I'm working on pulling data from a public API and converting the response JSON file to a Pandas Dataframe. I've written the code to pull the data and gotten a successful JSON response. The issue I'm having is parsing through the file and converting the data to a dataframe. Whenever I run through my for loop, I get a dataframe that retruns 1 row when it should be returning approximately 2500 rows & 6 columns. I've copied and pasted my code below:
Things to note:
I've commented out my api key with "api_key".
I'm new(ish) to python so I understand that my code formatting might not be best practices. I'm open to changes.
Here is the link to the API that I am requesting from: https://developer.va.gov/explore/facilities/docs/facilities?version=current
facilities_data = pd.DataFrame(columns=['geometry_type', 'geometry_coordinates', 'id', 'facility_name', 'facility_type','facility_classification'])
# function that will make the api call and sort through the json data
def get_facilities_data(facilities_data):
# Make API Call
res = requests.get('https://sandboxapi.va.gov/services/va_facilities/v0/facilities/all',headers={'apikey': 'api_key'})
data = json.loads(res.content.decode('utf-8'))
time.sleep(1)
for facility in data['features']:
geometry_type = data['features'][0]['geometry']['type']
geometry_coordinates = data['features'][0]['geometry']['coordinates']
facility_id = data['features'][0]['properties']['id']
facility_name = data['features'][0]['properties']['name']
facility_type = data['features'][0]['properties']['facility_type']
facility_classification = data['features'][0]['properties']['classification']

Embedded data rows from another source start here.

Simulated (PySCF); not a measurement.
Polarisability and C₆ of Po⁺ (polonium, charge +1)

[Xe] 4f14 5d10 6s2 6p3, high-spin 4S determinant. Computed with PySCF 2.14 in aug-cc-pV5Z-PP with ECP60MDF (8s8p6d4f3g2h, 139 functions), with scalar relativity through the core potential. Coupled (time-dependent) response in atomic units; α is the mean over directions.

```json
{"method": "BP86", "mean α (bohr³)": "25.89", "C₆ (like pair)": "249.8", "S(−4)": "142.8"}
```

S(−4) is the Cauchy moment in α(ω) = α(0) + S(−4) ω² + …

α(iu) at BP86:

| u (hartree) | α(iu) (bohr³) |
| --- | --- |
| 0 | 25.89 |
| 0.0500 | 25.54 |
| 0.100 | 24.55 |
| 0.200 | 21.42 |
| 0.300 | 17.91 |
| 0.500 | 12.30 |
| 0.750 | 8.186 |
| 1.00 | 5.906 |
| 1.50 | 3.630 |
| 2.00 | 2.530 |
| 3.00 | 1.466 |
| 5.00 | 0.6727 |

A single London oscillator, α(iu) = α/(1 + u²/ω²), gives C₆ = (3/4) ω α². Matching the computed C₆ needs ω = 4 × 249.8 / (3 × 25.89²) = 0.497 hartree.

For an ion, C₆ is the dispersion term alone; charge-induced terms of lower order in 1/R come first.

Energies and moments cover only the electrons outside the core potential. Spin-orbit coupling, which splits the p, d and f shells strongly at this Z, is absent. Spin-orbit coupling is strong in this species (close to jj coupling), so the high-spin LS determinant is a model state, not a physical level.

# Save data into pandas dataframe
facilities_data = facilities_data.append(
{'geometry_type': geometry_type, 'geometry_coordinates': geometry_coordinates,
'facility_id': facility_id, 'facility_name': facility_name, 'facility_type': facility_type,
'facility_classification': facility_classification}, ignore_index=True)
return facilities_data
facilities_data = get_facilities_data(facilities_data)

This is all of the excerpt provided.